Willy has been home for several months now, and all the reports bring good news. Here is a dog that was at severe risk for rehoming and that might possibly have injured a child. Now he is bonding with his little master.
The trust between small children and dogs is something that grows over time and with experience. Dogs often tend to see children as peers rather than pack leaders because children are usually affectionate or rowdy with dogs, and do not control their resources. Although most of us want to trust our dogs, we must also carefully monitor the relationship and interactions between our pets and children.
A fair number of clients come to us shortly after a baby is born with concerns about the relationship between their child and their dog. It’s common practice for parents-to-be to carry around a doll before the baby is born to get the dog used to the sight of a baby in her master’s arms. After the birth, but before the baby is brought home, many dog owners give the baby’s blanket to the dog so the dog will become familiar with the baby’s scent. Although we see no harm in either of these practices, we are not sure how much they contribute to the dog’s adjustment to the presence of a new baby.
The reality is that dolls don’t cry, coo, or make any other baby noises. Some dogs don’t give a fig for such sounds, but others are captivated for reasons that run the gamut from bonding, on the desirable side, all the way through to prey drive, on the very worrisome end of the scale. A very important but is that if we do all the right things, the vast majority of dogs will learn to get along just fine with our children, as they have for millennia.
Although we see no harm in the baby doll and blanket routines, allow us to add a simple idea or two to your arsenal that might be even more useful. First, recognize that once the baby comes home, your dog takes a step back in your household’s hierarchy. This is hard to imagine for many people who have raised or rescued and loved a dog. In fact, we have noticed that during pregnancy, both men and women psychologically preparing for being a parent may actually increase the amount of attention paid to the family dog. Expectant parents tend to talk to and pet their dog even more than normal.
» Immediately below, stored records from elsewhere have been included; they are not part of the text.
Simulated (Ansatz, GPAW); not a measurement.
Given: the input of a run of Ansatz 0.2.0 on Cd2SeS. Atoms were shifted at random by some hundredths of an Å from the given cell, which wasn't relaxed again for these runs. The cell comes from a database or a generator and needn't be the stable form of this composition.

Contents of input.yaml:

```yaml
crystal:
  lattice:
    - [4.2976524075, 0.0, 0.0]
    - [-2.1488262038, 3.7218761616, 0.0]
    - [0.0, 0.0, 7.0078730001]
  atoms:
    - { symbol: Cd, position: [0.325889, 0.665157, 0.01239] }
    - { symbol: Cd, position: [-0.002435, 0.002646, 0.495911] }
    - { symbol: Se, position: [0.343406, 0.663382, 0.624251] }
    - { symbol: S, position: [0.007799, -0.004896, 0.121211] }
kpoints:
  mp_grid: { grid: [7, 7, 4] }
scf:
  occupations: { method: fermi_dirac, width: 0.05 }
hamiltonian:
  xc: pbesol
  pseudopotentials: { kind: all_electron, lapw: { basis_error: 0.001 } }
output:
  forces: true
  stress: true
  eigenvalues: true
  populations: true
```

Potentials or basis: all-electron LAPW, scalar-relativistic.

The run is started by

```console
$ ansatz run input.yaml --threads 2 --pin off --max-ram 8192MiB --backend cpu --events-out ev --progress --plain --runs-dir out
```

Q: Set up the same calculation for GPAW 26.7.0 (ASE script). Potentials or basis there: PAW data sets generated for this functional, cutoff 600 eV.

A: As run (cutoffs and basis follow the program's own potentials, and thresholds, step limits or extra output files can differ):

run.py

With birth, however, that changes. Quite naturally, the dog assumes a different role because the new child will occupy such a large amount of your mental and emotional focus. If you’re not careful, you can take a dog that is used to a certain amount of fussing before pregnancy, get him used to even more attention during pregnancy, and then—from his perspective—suddenly draw back to what seems to him like being ignored.
As longtime breeders and trainers, we can assure you that the dog doesn’t understand the situation as you do. Mother dogs do not readily present their puppies to the father dog or even female pack mates. They’re naturally protective and concerned that the other dogs may confuse puppy noises for prey. The mother dog will actually discourage other dogs from approaching her nest for quite a while. Eventually, after the other dogs get accustomed to the scent, sounds, and sight of the baby dogs, momma dog will begin to permit a careful approach.
We can learn from this by making baby and dog introductions into less of a presentation and more of a non-event. Tethering your dog, and teaching your dog the go to bed command—teaching methods and skills we will cover at length in the coming chapters—can help indoctrinate your dog to the changes in the household.
It’s important that your dog learn your baby falls under the gentle protection of the pack leader and that he should focus on the job you give him: sit-stay, go to bed, etc. Over the first couple of weeks, you’ll notice that your dog, while interested in your baby, will get over the initial rush of excitement. That means he’ll get used to the scent, sound, and sight of your little one. At that point you might start to allow your dog to approach you while you’re holding the baby, but you should avoid holding the baby out to him as though presenting your dog with a new toy. Just like a mother dog, you’ll be giving him time to understand that your new baby is special to the pack leader, and therefore treated accordingly. In time, you’ll see your dog making correct decisions on his own about how to react to close encounters with the new arrival.
“Do you want to watch Downton Abbey or Animal Planet?”
It is a profound and simple truth in the realm of human existence that all power lies in the hands of those who hold the TV remote. In the dog-human relationship, it’s the human who should hold the remote. Within the healthy pack, decision-making is often fluid, with each party having input, but it’s the pack leader who has the last word.
Although it might seem cute that your dog brings you her leash as if to say, “Come on, let’s go for a walk!” or drops a ball or some other toy into your lap when she wants to play, what she is really doing is seeing how much she can get away with. We had one client whose dog would pick up his dinner bowl and drop it at her feet if he was hungry. Who says dogs are poor communicators? Adorable as the dog’s actions may be, what many dogs are really saying is: “I think you’re my maid. Let’s have some room service. Now.” It’s fine sometimes to go along with what your dog is asking you to do. But if you always do so, if you never contradict, if you rarely have your own agenda, then you’re creating layer after layer of miscommunication that tells your pet he is the decision maker, the one who determines what happens and when. This is problematic at any time, but especially so when situations change, such as when a new baby comes into the home and your priorities shift.
If your dog is clear on the chain of command—that you’re the one in charge and that you make all important decisions—then change won’t be so hard for him to accept. Dogs who think they have final say in the decision-making process live in a state of anticipation, which can exacerbate the anxiety that comes from change.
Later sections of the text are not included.